2.4x equity gap between low-income and other routes

When I calculated IEI scores for all 25 routes and grouped them by the median household income of the neighborhoods they serve I found that routes serving tracts in the bottom income quartile had an average IEI score 2.4 times higher than routes serving the top income quartile. That gap is the central finding of the project and I think it is the most important number because it puts a specific magnitude on something that was previously just described in general terms.

South LA and East LA routes score highest

When I mapped the results the highest-scoring routes were concentrated in South Los Angeles and East Los Angeles and the reason those corridors score so high is that they run along or parallel to high-volume freight routes like the I-710 and I-110 corridors where diesel truck traffic is especially heavy during morning hours when school buses are running.

Morning routes score 23% higher than afternoon routes on average

What surprised me was how much the time of day mattered. I found that morning routes on the same corridor scored about 23% higher than afternoon routes on average and the reason for that is morning peak traffic is heavier and the thermal inversion layer that forms overnight traps pollutants close to the ground until the atmosphere heats up and mixes mid-morning.

8 routes exceed EPA annual PM2.5 standard on a typical morning

When I compared the segment-level PM2.5 estimates to the EPA annual standard of 9 µg/m³ I found that 8 of the 25 routes had at least one prolonged corridor segment — meaning more than 400 meters — where the estimated concentration exceeded that standard during a typical morning run.

Technical Stack

Layer	Technology
Air quality data pipeline	Python — EPA AQS API, PurpleAir API, pandas for sensor fusion
Route segmentation	Python (Shapely, GeoPandas) — 100m interval point generation
Traffic weighting	Python — Caltrans CSV join, time-of-day factor application
Interactive map	Leaflet.js — route polylines colored by IEI score
Charts & summaries	Chart.js — route comparison bar charts, equity gap visualization
Hosting	GitHub Pages

Reflections

The biggest limitation I want to be upfront about is that I am estimating exposure from stationary sensors and not from sensors actually on the buses. The reason that matters is that air quality inside a moving vehicle can differ from the roadside measurements I used depending on vehicle speed, window position, and the bus's own engine emissions. A more rigorous study would put sensors on the buses themselves but that was outside the scope of what I could do with publicly available data.

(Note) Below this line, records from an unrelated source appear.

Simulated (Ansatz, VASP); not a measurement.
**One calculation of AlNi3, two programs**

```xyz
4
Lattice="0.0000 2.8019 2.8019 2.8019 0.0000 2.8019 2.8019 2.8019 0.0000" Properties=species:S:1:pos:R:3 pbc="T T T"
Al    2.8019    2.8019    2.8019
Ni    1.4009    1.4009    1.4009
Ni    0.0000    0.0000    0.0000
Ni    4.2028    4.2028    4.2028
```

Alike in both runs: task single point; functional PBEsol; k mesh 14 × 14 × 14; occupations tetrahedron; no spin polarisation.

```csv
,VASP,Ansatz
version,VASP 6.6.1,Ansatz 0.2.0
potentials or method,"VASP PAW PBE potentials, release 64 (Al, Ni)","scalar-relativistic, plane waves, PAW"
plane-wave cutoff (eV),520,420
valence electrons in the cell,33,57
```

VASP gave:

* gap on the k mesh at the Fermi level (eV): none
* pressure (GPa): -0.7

I also want to be clear that the PurpleAir sensors I used have gaps in spatial coverage and the reason that affects the results is that some 100m segments got their pollution estimate from a sensor that was farther away than I would have liked. I tried to flag high-uncertainty segments in the data but the map does not currently communicate that uncertainty to the user visually which is something I would fix in a future version.

What I took away from building this is that the hardest part of an environmental equity analysis is not finding the disparity — it is being specific about what is causing it and how confident you are in the numbers. I felt like having a concrete index score and a concrete finding (2.4x) made the project more useful than just saying pollution is worse in lower-income neighborhoods which everyone already knows. The point was to put a number on it and show exactly where on the map it happens.